Bono Shuts Down Taylor Swift Over Spotify

During the Web Summit Conference in Dublin last week, U2 front man Bono shared a stage with House of Cards producer Dana Brunetti and Soundcloud founder and CEO Eric Wahlflors. The segment of the conf...
Bono Shuts Down Taylor Swift Over Spotify
Written by Mike Tuttle
  • During the Web Summit Conference in Dublin last week, U2 front man Bono shared a stage with House of Cards producer Dana Brunetti and Soundcloud founder and CEO Eric Wahlflors. The segment of the conference was entitled “Movies & Music in the 21st Century.” The trio spoke with David Carr of the New York Times about “music and movies in a digital age as they discuss and debate the advantages and the challenges of disruption in this space.”

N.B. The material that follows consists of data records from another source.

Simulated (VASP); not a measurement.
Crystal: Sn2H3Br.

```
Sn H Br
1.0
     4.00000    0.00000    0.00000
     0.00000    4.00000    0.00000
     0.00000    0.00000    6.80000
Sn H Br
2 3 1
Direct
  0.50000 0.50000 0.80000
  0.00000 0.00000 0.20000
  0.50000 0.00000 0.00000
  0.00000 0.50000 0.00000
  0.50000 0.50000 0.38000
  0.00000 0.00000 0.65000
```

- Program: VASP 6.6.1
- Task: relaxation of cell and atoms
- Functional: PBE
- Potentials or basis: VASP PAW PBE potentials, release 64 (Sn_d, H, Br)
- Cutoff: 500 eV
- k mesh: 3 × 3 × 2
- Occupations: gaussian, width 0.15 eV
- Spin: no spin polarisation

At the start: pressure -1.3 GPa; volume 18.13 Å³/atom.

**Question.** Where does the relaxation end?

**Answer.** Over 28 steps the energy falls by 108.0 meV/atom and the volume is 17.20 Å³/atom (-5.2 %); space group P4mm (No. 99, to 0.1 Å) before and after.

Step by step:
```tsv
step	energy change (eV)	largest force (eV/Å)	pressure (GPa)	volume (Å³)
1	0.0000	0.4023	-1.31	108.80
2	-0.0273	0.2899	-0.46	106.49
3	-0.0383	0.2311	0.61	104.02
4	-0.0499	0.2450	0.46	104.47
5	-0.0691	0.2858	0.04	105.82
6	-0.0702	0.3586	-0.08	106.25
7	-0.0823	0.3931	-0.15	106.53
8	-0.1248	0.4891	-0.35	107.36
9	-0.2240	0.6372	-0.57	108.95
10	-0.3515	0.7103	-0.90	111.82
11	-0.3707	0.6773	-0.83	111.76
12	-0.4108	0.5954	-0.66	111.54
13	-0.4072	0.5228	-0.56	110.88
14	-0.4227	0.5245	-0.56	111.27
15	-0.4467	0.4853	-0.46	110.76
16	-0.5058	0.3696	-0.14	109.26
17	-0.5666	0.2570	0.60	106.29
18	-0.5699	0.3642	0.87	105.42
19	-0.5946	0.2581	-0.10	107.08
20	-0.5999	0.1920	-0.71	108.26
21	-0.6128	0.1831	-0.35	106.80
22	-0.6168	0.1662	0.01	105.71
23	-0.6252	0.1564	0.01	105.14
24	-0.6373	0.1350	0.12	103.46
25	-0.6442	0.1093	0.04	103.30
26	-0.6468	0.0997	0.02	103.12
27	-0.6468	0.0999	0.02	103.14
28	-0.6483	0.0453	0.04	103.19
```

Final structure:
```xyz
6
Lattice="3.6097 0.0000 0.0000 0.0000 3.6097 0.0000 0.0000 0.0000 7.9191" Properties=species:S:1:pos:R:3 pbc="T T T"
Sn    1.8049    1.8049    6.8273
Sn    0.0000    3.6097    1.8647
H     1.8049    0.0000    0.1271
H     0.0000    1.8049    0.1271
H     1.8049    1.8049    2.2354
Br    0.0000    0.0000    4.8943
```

    Bono brought a very different perspective to the topic of music streaming than Taylor Swift has been hawking for the past week.

    “I’m not willing to contribute my life’s work to an experiment that I don’t feel fairly compensates the creators of this music,” Swift said about streaming models, and Spotify particularly.

    While Swift lumps legitimate streaming services like Spotify in with illegal “piracy” and “file sharing” as driving down profits, Bono knows his business.

    “Spotify [is] giving up 70 percent of all [its] revenues to rights owners. It’s just that people don’t know where the money is because the record labels haven’t been transparent,” Bono pointed out.

    “The real enemy is not between digital downloads or streaming, the real enemy, the real fight is between opacity and transparency. The music business has historically involved itself in quite considerable deceit,” he continued. “But if we change that bit, and people can actually see how many times they’re being played, where they’re being played, get access to information on the people who are listening to them, get paid direct debit… I think those payments will add up to something, as the world gets more transparent.”

    Bono knows about this “deceit” firsthand. He and his U2 bandmates had quite the fight with their own label back in the early days of music downloads. Record companies often glossed over the coming digital revolution when time came to re-up contracts with bands. The hope was that the artists were ignorant of how big downloads were going to become and would sign away their rights to them without due diligence.

    U2 did no such thing.

    Bono does agree with Swift, who said that artists should “realize their worth and ask for it.” But his approach is the opposite of hers.

    “I think artists should be paid way more than they are,” he explained. “But the greatest way you serve your songs is to get them heard.”

    Bono thinks that Spotify and other such services that get a bands songs out to a wider audience is a good thing for newer bands.

    “I’m already paid too much. I’m a spoiled rock star,” he said. “I’m the wrong spokesperson for this, but I have to tell you if I were starting a band now, aged 17 or 18, I would be very excited… Though it is clear that there are some traumas as we move from physical to digital and 20th century to 21st century, and the people paying the highest price for those traumas are songwriters rather than performers, I still think forming a band is so exciting.”